Tuesday, April 16, 2013
I've been at this healthy journey since January. I have lost 35 lbs, lost inches, and dropped sizes. I thought I had my eye opening moment already. Well I was wrong. That moment came today.
I was cleaning out my closet, taking out clothes that are too big for me to wear now. It was a great feeling trying on jeans and seeing that they don't fit. I ended up with 3 pairs of jeans and have to get rid of 8. But that is not what made me cry.
I took a pair of jean capris off from the shelf and checked the size. They were a 23/24 in plus sizes. Shock came over my face. I vaguely remember buying a pair of jean capris last year that were snug and my husband suggested to get a bigger size. This had to be them. I reluctantly put them on, took a look in the mirror and burst into tears. They were super big on me but that didn't matter. What should have been a happy moment for me was one riddled with shame.
How could I let myself get that big? How could I think it was okay to just "get a bigger size"? Why didn't I see the damage I had done to myself? Why didn't I wake up sooner and make a change?

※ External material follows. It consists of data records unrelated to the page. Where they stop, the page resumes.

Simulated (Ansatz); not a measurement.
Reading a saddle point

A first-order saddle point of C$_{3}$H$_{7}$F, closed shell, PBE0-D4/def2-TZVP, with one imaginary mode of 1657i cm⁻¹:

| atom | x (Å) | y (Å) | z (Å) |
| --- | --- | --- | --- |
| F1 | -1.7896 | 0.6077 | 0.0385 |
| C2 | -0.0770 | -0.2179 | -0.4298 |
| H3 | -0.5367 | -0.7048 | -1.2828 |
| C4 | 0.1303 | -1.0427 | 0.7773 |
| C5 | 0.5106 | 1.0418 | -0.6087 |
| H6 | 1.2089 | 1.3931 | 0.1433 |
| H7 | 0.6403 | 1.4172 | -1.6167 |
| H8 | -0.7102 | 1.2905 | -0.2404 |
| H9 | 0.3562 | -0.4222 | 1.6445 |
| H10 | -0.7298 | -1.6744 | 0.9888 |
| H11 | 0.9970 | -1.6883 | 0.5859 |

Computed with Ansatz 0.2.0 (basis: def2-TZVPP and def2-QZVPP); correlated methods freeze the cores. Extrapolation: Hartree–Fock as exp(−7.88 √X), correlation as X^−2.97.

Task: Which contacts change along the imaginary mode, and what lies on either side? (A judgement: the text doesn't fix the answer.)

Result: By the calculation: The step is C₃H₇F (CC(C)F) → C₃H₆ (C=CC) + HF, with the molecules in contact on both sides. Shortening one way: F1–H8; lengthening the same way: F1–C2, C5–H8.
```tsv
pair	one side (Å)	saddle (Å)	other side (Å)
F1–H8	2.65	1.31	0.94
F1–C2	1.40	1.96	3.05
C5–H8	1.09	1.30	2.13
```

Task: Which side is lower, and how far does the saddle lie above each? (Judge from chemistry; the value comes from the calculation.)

I don't know why. I don't have the answer. I know what I need to do now. I need to stay on this journey and keep losing weight and living healthy. I WILL NOT LET MYSELF GET LIKE THAT AGAIN!
I had my daughter take a picture of me in those way too big capris. I need it as a permanent reminder that I will not go back down that road again. That road of shame is behind me.
I remembered that there is a picture of me on my FB page wearing those capris. I was taken 8/31/12. I was much larger then and even though I look happy I know I wasn't.
I'm going to post both pictures and with the end of this blog say bye bye to the old Amy.